Hampton Leedom was an officer and stockholder of Leedom, O'Connor & Noyes Company long prior to September 13, 1948.

The monthly payments to petitioner Hampton Leedom's former wife are not deductible by petitioners under section 23(u) of the 1939 Internal Revenue Code.

The payments to petitioner Hampton Leedom's former wife and claimed as deductions on the 1950, 1951 and 1952 returns were installment payments in discharge of a lump sum settlement to be paid over a period of less than 10 years and are not deductible under section 23(u) of the 1939 Internal Revenue Code.

The payments made to petitioner Hampton Leedom under the September 13, 1948 contract were compensation to petitioner Hampton*76 Leedom and not a gift, and, therefore, taxable under section 22(a) of the 1939 Internal Revenue Code.

Opinion

MULRONEY, Judge: The payments made by petitioner Hampton Leedom under order of the Circuit Court of Milwaukee County, dated October 28, 1948, were payments of temporary alimony before the divorce and hence not deductible under section 23(u) of the 1939 Internal Revenue Code. The cited statute allows as a deduction in the husband's return amounts includible under section 22(k) in the gross income of the wife. The latter section provides for including as a part of the wife's gross income periodic payments "received subsequent to such decree" of divorce. See Richardson v. Commissioner, 234 Fed (2d) 248, affirming Memorandum Opinion of this Court [14 TCM 941, T.C. Memo. 1955-234].

Petitioner Hampton Leedom's payments to his former wife of one-half of the monthly payments provided in the retirement bonus contract were not deductible under section 23(u), Internal Revenue Code of 1939. Such payments would not be includible in the wife's gross estate under section 22(k) because they would not be "periodic payments" as that term is defined in said statute. *77 That statute provides the wife shall include "periodic payments" of alimony in her gross income and then states, in part..

"Installment payments discharging a part of an obligation the principal sum of which is, in terms of money or property, specified in the decree or instrument shall not be considered periodic payments for the purposes of this subsection; except that an installment payment shall be considered a periodic payment for the purposes of this subsection if such principal sum, by the terms of the decree or instrument, may be or is to be paid within a period ending more than 10 years from the date of such decree or instrument, * * *."

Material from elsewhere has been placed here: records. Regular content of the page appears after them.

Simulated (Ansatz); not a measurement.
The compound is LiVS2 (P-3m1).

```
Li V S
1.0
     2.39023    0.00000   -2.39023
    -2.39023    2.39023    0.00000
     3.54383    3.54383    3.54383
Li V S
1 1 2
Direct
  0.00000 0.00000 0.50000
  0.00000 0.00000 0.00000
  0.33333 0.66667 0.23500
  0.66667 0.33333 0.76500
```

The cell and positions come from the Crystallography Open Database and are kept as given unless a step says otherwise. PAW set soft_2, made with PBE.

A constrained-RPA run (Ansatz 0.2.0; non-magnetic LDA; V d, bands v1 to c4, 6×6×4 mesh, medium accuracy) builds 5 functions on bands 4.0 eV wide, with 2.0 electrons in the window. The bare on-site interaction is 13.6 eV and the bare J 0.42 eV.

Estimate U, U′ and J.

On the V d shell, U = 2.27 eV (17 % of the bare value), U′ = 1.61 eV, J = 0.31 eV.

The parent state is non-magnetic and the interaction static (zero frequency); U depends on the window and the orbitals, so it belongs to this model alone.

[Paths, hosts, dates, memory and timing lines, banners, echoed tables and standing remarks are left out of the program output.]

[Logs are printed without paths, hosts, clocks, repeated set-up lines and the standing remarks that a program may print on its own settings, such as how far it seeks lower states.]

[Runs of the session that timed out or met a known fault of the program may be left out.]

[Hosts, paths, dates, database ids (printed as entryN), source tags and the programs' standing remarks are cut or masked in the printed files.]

The decree gave the wife one-half of the monthly payments provided by the retirement bonus contract as a part of the final division of property and estate of the husband. The retirement bonus contract provided for the payment of $45,000 in monthly installments of $625 a month. This means the principal sum, or $45,000, would be paid in about six years. Under the statute, installment payments of a fixed principal are not periodic payments unless the principal sum "by the terms of the decree * * * may be or is to be paid within a period ending*78 more than 10 years from the date of such decree * * *." The divorce decree of February 9, 1950 gave the wife one-half of the monthly payments due under the contract commencing with the March 1, 1950 payment. The period fixed by the decree and contract when the installment payments would end was less than 10 years from the date of the decree. Respondent was right in disallowing deductions claimed by petitioner Hampton Leedom for the payments made to his former wife of one-half the monthly installments provided for in the retirement bonus contract.

The remaining question is whether the amount received under the retirement bonus contract was a gift or was in the nature of compensation for services rendered. Petitioner Hampton Leedom did not include in his income the last $7,500 paid under the retirement bonus contract in 1953 and now contends all the payments received during the years 1949 through 1953 in liquidation of the contract represent a gift rather than compensation. Respondent held such amount received under the contract was compensation and includible in gross income under section 22(a) of the 1939 Code.

According to the contract, the entire amount of the retirement bonus*79 was to be paid to Hampton Leedom "in recognition of his long and active association as an officer and director of the Company." The company treated this as a wage account and withheld taxes on payments made in liquidation of the retirement bonus. Petitioner, on his income tax returns for 1949 to 1952, inclusive, treated the amounts received as wages from Leedom, O'Connor & Noyes Company.

In Ruth Jackson, 25 T.C. 1106, where, after reviewing a number of prior decisions, we held a similar bonus taxable, we said:

"Where the relationship of employer and employee has existed, and services have been performed in the course of such relationship, the presumption is that the amount received is for the services and is not a gift. [Citations]. And where the payment * * * has been charged by the employer on his books to salary or operating expense, there is a particularly strong indication that a gift was not intended. * * *"

The question is one of intention but a donative intention is not shown by the mere absence of legal liability to pay additional compensation. L. Gordon Walker, 25 T.C. 832. In the cited case we said:

"Even though a payment for services*80 was entirely voluntary, was in addition to the agreed salary, and was made without legal obligation, it is 'compensation' * * *."

There are other facts and circumstances which strongly indicate the payment of the retirement bonus was not intended as a gift. The bonus sum to be paid Leedom was a part of the consideration in the contract that called for Leedom's transfer of stock and his agreeing not to enter the fire and casualty insurance business in Wisconsin for five years, and his making the retirement statement.

Upon the whole record of all of the facts and circumstances we hold the payment of the retirement bonus was not a gift and was compensation and subject to the income tax.

Decision will be entered under Rule 50.

Related

Walker v. Commissioner
25 T.C. 832 (U.S. Tax Court, 1956)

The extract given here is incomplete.